There are many challenges in making sure a wifi network can handle all these uses at once, he said. To start, many arenas and stadiums are quite old and not even wired for wifi. Often a wireless network has to be built from scratch. Weaver recommended making the network “very, very redundant” as a precaution.
The nature of sporting events also means its hard to test a network’s capabilities until it’s already in use by thousands of fans. A speed test can be done inside an empty stadium, but that’s hardly relevant once the space is packed with people.
“The attenuation of our bodies is huge in these stadiums,” Weaver said, adding that some universities use that to their advantage, putting access points directly under seats, turning fans into antennae.
Because stadium and arena wifi-use is event driven, networks have to deal with stretches of inactivity only to be suddenly bombarded when something significant happens in a game.

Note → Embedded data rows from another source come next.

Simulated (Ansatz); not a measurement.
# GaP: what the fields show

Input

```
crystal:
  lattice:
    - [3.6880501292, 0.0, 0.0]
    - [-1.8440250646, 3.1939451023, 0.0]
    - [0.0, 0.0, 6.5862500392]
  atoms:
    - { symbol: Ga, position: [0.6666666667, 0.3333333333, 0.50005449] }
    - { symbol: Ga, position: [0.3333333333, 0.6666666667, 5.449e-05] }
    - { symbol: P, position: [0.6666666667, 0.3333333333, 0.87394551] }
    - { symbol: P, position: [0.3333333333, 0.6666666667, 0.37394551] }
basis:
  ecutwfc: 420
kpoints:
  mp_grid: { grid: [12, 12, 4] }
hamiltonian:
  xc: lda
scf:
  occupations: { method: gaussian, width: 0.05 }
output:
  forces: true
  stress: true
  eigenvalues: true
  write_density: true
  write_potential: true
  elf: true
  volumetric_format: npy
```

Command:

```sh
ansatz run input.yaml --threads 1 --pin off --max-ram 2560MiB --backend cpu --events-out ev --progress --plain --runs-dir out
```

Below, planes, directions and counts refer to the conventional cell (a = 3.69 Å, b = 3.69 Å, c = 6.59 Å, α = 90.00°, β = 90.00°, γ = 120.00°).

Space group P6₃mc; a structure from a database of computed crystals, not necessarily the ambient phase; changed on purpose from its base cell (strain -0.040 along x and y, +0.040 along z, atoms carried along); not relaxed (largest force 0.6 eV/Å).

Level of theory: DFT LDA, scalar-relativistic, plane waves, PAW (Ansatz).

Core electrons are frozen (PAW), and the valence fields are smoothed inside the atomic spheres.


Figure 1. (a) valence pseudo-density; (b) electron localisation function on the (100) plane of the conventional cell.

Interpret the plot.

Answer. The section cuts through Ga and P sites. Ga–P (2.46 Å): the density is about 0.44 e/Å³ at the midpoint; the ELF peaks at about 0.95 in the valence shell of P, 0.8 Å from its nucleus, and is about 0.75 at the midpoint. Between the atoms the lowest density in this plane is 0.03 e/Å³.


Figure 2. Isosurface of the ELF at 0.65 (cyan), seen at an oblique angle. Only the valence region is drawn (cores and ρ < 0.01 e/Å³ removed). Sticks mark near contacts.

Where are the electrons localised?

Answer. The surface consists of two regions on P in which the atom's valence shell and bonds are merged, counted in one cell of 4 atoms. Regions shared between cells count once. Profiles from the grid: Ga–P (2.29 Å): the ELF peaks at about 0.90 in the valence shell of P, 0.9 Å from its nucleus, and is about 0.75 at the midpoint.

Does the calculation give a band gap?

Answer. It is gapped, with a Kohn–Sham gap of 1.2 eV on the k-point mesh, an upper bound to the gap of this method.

A bad call may mean 10,000 people rushing to use the network at once. Conversely, a boring game may produce an even heavier load, as fans look for entertainment elsewhere.
If that elsewhere is the parking lot for a tailgate, then the wifi has to also be accessible out there, Weaver said. Now, universities want to reach people before they even set foot in a stadium, meaning the network must be large enough to be just as reliable outside.
“I can digitally engage with that guest earlier,” Weaver said. “The sooner, the better. The stadium network is no longer just in the stadium.”